2008 Hurricanes: The effects of the embargo became particularly acute in the wake of last year's hurricanes that battered the island. In September 2008, Hurricane Ike alone destroyed 500,000 homes and left 2.5 million Cubans without shelter. Altogether, a series of hurricanes and tropical storms flooded farms and devastated small towns, destroying crops and livelihoods. Because of the U.S. embargo and travel ban, Cuban Americans were severely restricted in their ability to send aid to their relatives or to travel there to help rebuild.

Church Situation: Cuba still places significant and unacceptable restrictions on the Church's freedom in education, mass communications, and receiving pastoral agents from abroad.

From February 20 – 26, 2008, a decade after Pope John Paul II's historic trip to Cuba, Vatican Secretary of State, Cardinal Tarcisio Bertone, visited Cuba to help strengthen the faith of the Cuban people and help improve Church-State relations. The Cardinal met with church leaders, Cuban government officials, and the nation's president, Raúl Castro. This trip was well received by many parties in Cuba. Most recently, Raúl Castro attended the beatification of Cuban-born friar Brother José Ollalo Valdés O.H. in November 2008.

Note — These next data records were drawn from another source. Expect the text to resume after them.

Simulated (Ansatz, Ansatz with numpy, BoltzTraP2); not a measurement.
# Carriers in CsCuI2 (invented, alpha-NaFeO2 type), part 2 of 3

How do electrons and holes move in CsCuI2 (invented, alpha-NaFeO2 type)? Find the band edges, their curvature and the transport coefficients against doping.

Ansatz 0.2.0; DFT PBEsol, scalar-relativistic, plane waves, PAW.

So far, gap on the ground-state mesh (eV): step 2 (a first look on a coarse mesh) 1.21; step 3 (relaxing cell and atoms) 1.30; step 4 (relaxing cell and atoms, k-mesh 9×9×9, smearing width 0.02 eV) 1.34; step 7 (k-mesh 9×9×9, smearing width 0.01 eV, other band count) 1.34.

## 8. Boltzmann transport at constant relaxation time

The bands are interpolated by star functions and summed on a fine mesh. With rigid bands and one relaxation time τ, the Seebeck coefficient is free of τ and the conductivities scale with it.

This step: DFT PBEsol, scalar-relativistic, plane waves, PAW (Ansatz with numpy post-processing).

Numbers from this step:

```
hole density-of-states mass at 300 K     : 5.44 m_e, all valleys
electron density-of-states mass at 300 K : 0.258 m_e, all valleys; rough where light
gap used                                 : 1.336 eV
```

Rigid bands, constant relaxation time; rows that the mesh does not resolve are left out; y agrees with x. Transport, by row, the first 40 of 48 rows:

The Holy See, the Cuban Bishops and the USCCB have strongly denounced the Cuban crackdown on peaceful dissent and the unwarranted use of the death penalty. USCCB continues to stand with the Church in Cuba in defending full religious liberty and opposing governmental intrusions into and restrictions on ecclesial life. Along with the Cuba bishops, USCCB believes engagement with Cuba will do more than the current policy to promote respect for human rights. USCCB's basic message over the years has emphasized:

  • The principal effect of the U.S. embargo has been to strengthen government control, providing the basis for excuses and denunciations of the U.S.
  • Dollar-laden tourists and the party faithful in Cuba live well enough, but most Cubans are poor and they suffer real and constant deprivation of both food and other human needs.
  • The Church in Cuba is strongly opposed to the U.S. embargo, as are most political dissidents.

USCCB is well aware of the many limitations on the freedom of the Church and other parts of civil society in Cuba, of the routine violations of human rights, and limitations on freedom of speech and assembly. However, many decades of U.S. imposed isolation have not had any discernible impact on the current regime. As was the case before the fall of the Berlin Wall, engagement and cultural exchange can be agents of change, not isolation.


USCCB urges Congress to support the H.R. 874, Freedom to Travel to Cuba Act, which would end the travel limitations on visits to Cuba by all Americans. We also support an eventual end to an economic embargo that is morally unacceptable and politically counterproductive. The goals of improving the lot of the Cuban people and encouraging the democratization of the governance of Cuba are best accomplished through greater, rather than less, contact between the Cuban and American people.